As she looked at the freshly painted benches and leafy new trees, Betty Bland-Thomas said she felt a little more alive.
"People need space," said the South Baltimore community leader, watching her neighborhood park receive a rapid facelift Saturday morning. "We can't always be surrounded by concrete. You need your bread and butter and running water, but you also need grass and trees to have real quality of life."
Bland-Thomas had an unlikely source to thank for the dose of green renewal. CSX Transportation is better known for loud metal trains and large industrial lots. But as part of a sweeping effort to improve relations with Baltimore, employees of the rail giant spent Saturday freshening up Solo Gibbs Park, the area of grass and athletic courts you pass if you walk along Hamburg Street to a Ravens or Orioles game.
City leaders had a contentious relationship with CSX after poor communications marred the response to a July 2001 fire in the Howard Street Tunnel. But both sides have worked to mend fences in recent years, and last month, they announced a multipronged agreement to improve safety in the tunnel.

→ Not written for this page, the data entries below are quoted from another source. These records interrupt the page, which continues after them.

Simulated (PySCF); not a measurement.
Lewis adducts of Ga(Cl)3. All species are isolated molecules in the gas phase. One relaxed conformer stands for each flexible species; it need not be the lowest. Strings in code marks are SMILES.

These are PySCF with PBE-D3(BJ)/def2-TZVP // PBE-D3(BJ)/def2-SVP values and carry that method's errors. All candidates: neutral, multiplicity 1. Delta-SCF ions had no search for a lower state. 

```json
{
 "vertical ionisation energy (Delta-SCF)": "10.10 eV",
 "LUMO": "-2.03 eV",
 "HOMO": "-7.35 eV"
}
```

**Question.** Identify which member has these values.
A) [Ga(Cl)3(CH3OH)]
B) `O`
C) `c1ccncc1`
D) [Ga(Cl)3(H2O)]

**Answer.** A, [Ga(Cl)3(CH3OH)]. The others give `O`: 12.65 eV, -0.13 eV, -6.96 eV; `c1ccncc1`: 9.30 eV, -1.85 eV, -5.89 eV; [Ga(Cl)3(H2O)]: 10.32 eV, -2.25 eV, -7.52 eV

CSX officials called Saturday's park rehabilitation in Sharp-Leadenhall another sign of the warmer relationship.
"Baltimore is such an important city for us," said Sharon Daboin, a community relations vice president for CSX. "And we want to show our appreciation for how much they put up with from us."
CSX brought together 125 volunteers, including employees, community members and a crew of midshipmen from the U.S. Naval Academy to slap new coats of red paint on benches, pull weeds from the ball field and replace dead trees with live ones.
They asked neighborhood children for input on a mural, which features a train representing CSX, a large Ravens logo and a portrait of Frederick Douglass, who once gave a speech under a tree in the historic park.
"I just like to see the community back together, enjoying each other," said Terry Garland, 26, who has lived in Sharp-Leadenhall his entire life.
"They've done more than I expected," said Bland-Thomas. "It would have taken us so long to do what they've done in one day."
CSX, based in Jacksonville, Fla., and the largest rail operator in the eastern U.S, maintains an overall goal of planting one tree for every one of its 21,000 miles of track. The rail company crossed 30 off its list on Saturday, with volunteers planting redbuds, maples and oaks in the park and along Hamburg Street. CSX footed the bill for the trees and other supplies, which exceeded $5,000.
"I have no more strength in my right hand," said CSX claims worker Paul Janssen, who had planted eight trees despite beginning the day with a sore elbow.
Asked why he hadn't done something easier, like painting, Janssen said, "Painting is not manly. You don't get anything done just sitting around. I'll outwork all these Navy kids."